1981: China Drops 'Jobs For All' Policy
By Graham Earnshaw in Peking November 25, 1981
The Chinese government announced yesterday that it will no longer accept responsibility for providing full employment, supposedly one of the main advantages of the Socialist system. In a major policy shift, the People's Daily said that the onus for finding jobs for China's millions would in future be shared by several different levels, including the workers.
"We give up. Go find your own jobs!"
Individuals will be encouraged to support themselves financially by various legal means, and controls on private businesses will be relaxed even further in an effort to soak up the huge pool of unemployed in China's cities.
Ever wonder why Communism started to relax? This is why.
The paper stressed the need to expand the self-employed sector of the economy. This means more street hawkers, piano-tuners, shoe-shine boys, rat-catchers, cobblers and other service trades - virtually all of which were abolished under the Cultural Revolution.
But many young people, brought up under Chairman Mao to condemn small traders as evil speculators or "bourgeois remnants", are not willing to take such jobs.
Yes, small traders, the worst enemy of all.

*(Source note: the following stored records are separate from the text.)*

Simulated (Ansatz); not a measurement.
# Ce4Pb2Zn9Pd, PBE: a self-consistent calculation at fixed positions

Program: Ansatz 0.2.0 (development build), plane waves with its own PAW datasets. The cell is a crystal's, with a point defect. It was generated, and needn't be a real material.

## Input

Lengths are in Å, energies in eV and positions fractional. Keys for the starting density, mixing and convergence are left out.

As an added incentive to workers to find work on their own, the new directive suggested that some self-employed people could become eligible to join the Communist Party - the road to real power in China. All workers in China have until now been "assigned" work by the State, with virtually no choice as to what that work may be. There are no unemployment benefits for those not lucky enough to be assigned jobs.
An article in the official party magazine Red Flag in June said that there were 10 million people "waiting to be assigned jobs." An official in Shanghai earlier this year said that she understood the number of unemployed to be over 20 million.